Thanks to everyone who replied! If you haven’t already, please make sure to take a look at the chart that illustrates the main finding:
https://i.postimg.cc/tgFkDKWT/overwatch2-season3-matchmaker-moving-average.png
(It’s unfortunate that the forums won’t allow embedding an image; having the main plot right in the middle of the text would have looked much better. As it is, the URL gets lost in the rest of the text.)
To the individual points:
This is one possible explanation yes, and I would not dismiss it out of hand, but it leaves two important questions unanswered:
- Why does the distribution reverse modes with such consistent regularity, i.e. every 25 games?
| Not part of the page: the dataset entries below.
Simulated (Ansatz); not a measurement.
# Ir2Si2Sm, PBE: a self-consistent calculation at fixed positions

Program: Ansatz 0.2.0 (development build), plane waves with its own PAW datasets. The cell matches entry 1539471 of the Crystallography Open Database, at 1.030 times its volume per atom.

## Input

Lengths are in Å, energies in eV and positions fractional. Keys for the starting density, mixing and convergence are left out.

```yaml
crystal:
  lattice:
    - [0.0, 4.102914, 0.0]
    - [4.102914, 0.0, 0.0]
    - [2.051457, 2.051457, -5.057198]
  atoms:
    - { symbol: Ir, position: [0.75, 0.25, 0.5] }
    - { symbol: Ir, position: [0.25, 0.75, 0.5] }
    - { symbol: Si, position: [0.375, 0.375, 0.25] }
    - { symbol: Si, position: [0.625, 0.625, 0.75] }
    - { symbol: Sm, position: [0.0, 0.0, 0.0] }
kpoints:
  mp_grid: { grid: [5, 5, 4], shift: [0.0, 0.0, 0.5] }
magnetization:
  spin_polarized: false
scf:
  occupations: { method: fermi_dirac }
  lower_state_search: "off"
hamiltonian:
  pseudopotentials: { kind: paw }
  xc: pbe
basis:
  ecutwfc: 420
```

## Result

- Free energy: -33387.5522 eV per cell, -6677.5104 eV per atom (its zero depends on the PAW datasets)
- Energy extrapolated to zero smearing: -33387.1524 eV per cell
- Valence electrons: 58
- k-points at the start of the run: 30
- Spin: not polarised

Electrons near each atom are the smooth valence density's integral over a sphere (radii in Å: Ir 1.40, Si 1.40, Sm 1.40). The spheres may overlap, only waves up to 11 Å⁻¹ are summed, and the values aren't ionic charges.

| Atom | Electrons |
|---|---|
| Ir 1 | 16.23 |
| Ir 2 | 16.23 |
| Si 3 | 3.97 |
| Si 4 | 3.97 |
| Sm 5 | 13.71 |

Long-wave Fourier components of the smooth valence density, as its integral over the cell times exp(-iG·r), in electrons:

- Why does the effect appear even though every cycle spans multiple play sessions?
These are related, but let’s consider (1) first.
It is plausible to claim that players might get into a certain behavioral or psychological “groove”, and that the concomitant intensity burns out and leads to a crash. Certainly, there are many relevant variables that might drive player behavior in a way that could affect performance, and thereby outcome. The problem is that these effects ought to be local with respect to clock time, not with respect to match count. That is to say: If I burn out after an intense winning or losing streak, one would expect to be able to predict this outcome after a certain number of minutes or hours, regardless of the number of matches played. Attention definitely fatigues after some time, but attention is going to vary with time spent not matches played. However, the seasonality observed in the time series above is tied to match count, not to clock time. It would be extremely strange, to say the least, if I became fatigued or inspired at 25 matches consistently, when the total clock time to complete 25 matches varies as much as it does.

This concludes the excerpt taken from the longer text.